Since IBM, the integrator on the software upgrade, and SAP sent in consultants, "the problems that we could blame on software [have been] diminishing pretty dramatically," Morphis said during the webcast.

Company employees are "now making sure we are effectively using the software," he said. "We learned during the quarter [that] we had a couple programs we just weren"t using correctly. Now that we"ve figured those things out, we think that by the end of this quarter, we should be making pretty good headway."

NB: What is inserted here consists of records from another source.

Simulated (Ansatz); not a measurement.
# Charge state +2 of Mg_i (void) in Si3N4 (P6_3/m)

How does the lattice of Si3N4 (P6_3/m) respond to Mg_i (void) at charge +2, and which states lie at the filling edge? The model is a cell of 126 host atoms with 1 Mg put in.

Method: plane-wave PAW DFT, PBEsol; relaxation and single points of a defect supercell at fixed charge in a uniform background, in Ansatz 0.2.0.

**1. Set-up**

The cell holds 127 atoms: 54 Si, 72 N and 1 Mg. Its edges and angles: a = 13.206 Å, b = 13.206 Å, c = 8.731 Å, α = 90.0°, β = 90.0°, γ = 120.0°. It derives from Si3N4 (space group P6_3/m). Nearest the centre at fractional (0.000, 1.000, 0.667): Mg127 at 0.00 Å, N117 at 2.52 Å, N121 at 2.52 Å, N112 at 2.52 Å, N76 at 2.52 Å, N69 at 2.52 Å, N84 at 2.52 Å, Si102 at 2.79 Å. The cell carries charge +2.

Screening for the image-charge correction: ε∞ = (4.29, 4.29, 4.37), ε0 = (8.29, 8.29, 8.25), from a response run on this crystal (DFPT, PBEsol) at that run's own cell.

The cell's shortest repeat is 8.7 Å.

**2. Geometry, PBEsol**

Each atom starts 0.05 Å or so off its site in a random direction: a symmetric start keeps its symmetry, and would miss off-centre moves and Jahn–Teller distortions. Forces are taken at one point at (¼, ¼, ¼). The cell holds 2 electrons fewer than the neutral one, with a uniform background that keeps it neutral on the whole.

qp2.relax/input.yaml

In an interview, Morphis said the most persistent problem has been the inability to supply furniture frames, which are manufactured internally, in a timely manner. The delays arose from a change in the way the 5,500 wooden pieces that are assembled into the frames are stored and handled. It was also difficult to get accurate data to predict demand, in part because SAP requires real-time information feeds on inventory usage while Rowe"s staff was accustomed to doing batch downloads at the end of each day.

Moreover, there were difficulties in converting from a system that handled inventory at the subassembly level, such as a completed backrest, to one that functioned at the individual component level, said Morphis. "We didn"t anticipate these problems as well as we should have. We got behind in the physical manufacturing process."

He declined to divulge the overall cost of the system or how much the resulting problems will cost to fix. But he said the latter would probably not be "significant."

As part of the company"s ongoing turnaround, Rowe employees are getting additional training on the system. The company has also made production more efficient by pooling similar orders instead of running the line in a one-off way.

"We are, we believe, almost out of the woods," said Morphis, adding that the backlog should be fulfilled over the next two quarters. Even with the recent problems, the new ERP system should provide a backbone for the company to find further savings.

William Wohl, a spokesman for SAP Americas Inc., said SAP knows from experience that any company that goes through such an enormous business transformation almost always faces short-term challenge. Nevertheless, such companies ultimately achieve "those objectives to transform the business, and Rowe has indicated to us they see the light at the end of the tunnel."